Retrieval practice is a form of memorization that goes something like this:
You read a passage. You recall information from that passage immediately after reading by taking a test. You retain more information over time compared to people who don't use retrieval practice.
One study published in Science, a journal by the American Association for the Advancement of Science, found this third point to be true. The researchers who conducted the study divided 200 college students into four groups of 50 and had each group study a short science-related passage.
The first group simply read the passage for five minutes; the second group used rote learning by reading the passage for five minutes four consecutive times (20 minutes altogether); the third group used concept mapping by drawing diagrams and using them to link the passage's concepts together; and the fourth group used retrieval practice by reading the passage, taking a recall quiz, and repeating the process once more.
A week after the four groups interacted with the passage in different ways, each student in the study was given a short test regarding the passage's contents. What the researchers found was that students in the fourth group who used retrieval practice retained 50% more of the information from the passage than students in the other groups.
This is why one New York Times headline read, To Really Learn, Quit Studying and Take a Test.
Mentioned in the article for this headline was Robert Bjork, a psychologist at the University of California, Los Angeles. When asked why he thought the students who used retrieval practice performed better in the study, he said, "When we use our memories by retrieving things, we change our access [to the information]. What we recall becomes more recallable in the future. In a sense you are practicing what you are going to need to do later.”
While this study suggests that retrieval practice is better than other study tactics, it also explains why taking SAT prep courses that involve practice tests is so effective. In other words, reading a book about mastering the critical reading portion of the SAT won't help you as much as taking reading tests similar to those on the real SAT.
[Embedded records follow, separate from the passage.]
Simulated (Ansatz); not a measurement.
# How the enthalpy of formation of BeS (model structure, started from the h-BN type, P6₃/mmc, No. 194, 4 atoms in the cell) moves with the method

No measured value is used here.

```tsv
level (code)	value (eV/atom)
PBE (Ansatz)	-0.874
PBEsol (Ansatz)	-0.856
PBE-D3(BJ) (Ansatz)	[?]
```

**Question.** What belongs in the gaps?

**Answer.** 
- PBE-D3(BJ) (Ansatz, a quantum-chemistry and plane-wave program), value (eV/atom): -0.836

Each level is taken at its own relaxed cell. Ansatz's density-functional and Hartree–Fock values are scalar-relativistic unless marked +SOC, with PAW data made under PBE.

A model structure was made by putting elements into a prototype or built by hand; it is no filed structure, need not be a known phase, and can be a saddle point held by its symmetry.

When looking through past studies, it's easy to become confused about which study tactic is the best. This is because new studies often disprove the findings of previous studies – much like the retrieval practice study disproved the findings in studies that supported concept mapping's effectiveness. Like concept mapping was found to be one of the most effective kinds of learning in the past, new studies show that retrieval practice is now the most effective.
Regarding research and studies, it's best to adopt the latest and most popular findings as technology and awareness are always improving. And because the latest and greatest amount of studies suggest that retrieval practice is the most effective form of learning, it's wise to use retrieval practice to increase your chance of success, whether you're studying for the SAT, ACT, GED, or other exam.